The Carpetbagger Report has this up
Top Bush administration officials seem to revel in historical analogies, particularly when it comes to the war in Iraq. At different times, the Bush gang has referenced Korea, the Revolutionary War, WWI, and the Civil War. By mid-2005, the president had settled on World War II as a personal favorite.
Secretary of State Condoleezza Rice is especially fond of pointing to history to justify White House decisions. When pressed a few months ago about the failures of the administration’s policies in the Middle East, Rice told reporters, “I’m a student of history, so perhaps I have a little more patience with enormous change in the international system. It’s a big shifting of tectonic plates, and I don’t expect it to happen in a few days or even in a year.” Apparently, Rice’s detractors just don’t know enough about history to make sound judgments. We should leave it all to Dr. Rice.
With this in mind, the Wall Street Journal noted today that when Rice compares today’s challenges in the Middle East to the Cold War and post-World War II Europe, as she does quite frequently, she has no idea what she’s talking about.
Her contention is while things may look bad now in Iraq and elsewhere in the region, history is on the administration’s side. She pushed a similar argument to reporters last month. The Middle East is “moving toward something that I am quite certain will not have a full resolution and that you will not be able to fully judge for decades,” she said.
Critics dismiss Ms. Rice’s references to the Cold War as both convenient and a sign of her limited frame of reference. The challenges facing Europe in 1946, they say, bear little similarity to those of the Middle East in the 21st century.
“The administration’s reservoir of historical analogies seems limited to the 1914-1991 period. And it’s all about Europe,” said Adam Garfinkle, a former Rice speechwriter who edits the foreign-policy journal The American Interest. “No one in a senior position in this administration seems to have even the vaguest notion of modern Middle Eastern history.”
When a Rice speechwriter says the administration’s top officials are clueless, you know it’s bad.
Of course, Rice’s misguided perspective, in which she seems to force modern situations into the historical models she’s familiar with, have real consequences. As the WSJ noted, Rice “tends to portray events, particularly the clash between what she calls ‘moderation’ and ‘extremism’ in the Middle East, as driven by huge, almost inevitable forces that make diplomacy impractical, or even irrelevant.” Rice personally fed that notion this week by insisting diplomatic negations had nothing to do with “deal making.”

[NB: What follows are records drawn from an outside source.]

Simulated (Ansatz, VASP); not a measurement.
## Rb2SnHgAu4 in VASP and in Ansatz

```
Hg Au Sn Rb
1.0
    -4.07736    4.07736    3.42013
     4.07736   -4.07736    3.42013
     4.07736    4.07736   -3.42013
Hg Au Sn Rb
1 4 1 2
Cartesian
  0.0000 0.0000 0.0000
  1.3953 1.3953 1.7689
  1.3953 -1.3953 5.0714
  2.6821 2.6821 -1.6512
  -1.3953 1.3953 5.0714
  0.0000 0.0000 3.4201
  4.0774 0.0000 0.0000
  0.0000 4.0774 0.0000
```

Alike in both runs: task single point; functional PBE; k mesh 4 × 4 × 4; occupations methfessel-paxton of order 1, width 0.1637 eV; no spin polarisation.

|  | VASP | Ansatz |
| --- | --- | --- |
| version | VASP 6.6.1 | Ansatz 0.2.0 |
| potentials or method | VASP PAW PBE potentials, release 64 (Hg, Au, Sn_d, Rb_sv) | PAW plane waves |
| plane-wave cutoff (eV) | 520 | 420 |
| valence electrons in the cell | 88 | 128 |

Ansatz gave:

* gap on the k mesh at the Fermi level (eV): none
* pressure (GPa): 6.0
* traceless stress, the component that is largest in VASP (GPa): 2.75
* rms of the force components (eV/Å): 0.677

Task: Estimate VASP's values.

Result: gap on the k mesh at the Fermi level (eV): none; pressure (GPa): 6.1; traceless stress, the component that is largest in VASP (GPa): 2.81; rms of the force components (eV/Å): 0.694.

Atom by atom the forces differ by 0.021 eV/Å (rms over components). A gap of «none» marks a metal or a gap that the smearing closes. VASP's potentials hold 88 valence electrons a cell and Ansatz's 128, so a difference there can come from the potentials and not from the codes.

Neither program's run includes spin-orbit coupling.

“There’s a tendency to think about diplomacy as something that is done untethered to the conditions underlying it or the balance underlying it,” she said. “In fact, that’s not the way that it works. You aren’t going to be successful as a diplomat if you don’t understand the strategic context in which you are actually negotiating. It is not deal-making.”
Aaron David Miller, a public policy scholar at the Woodrow Wilson Center and former advisor to Secretaries of State from George Schulz to Colin Powell, said Rice’s comments were so misguided, he “nearly fell off [his] chair” when he read them.
Remember, back in 2000, when candidate George W. Bush said it didn’t matter if he knew anything; what mattered was he’d have top-notch advisors?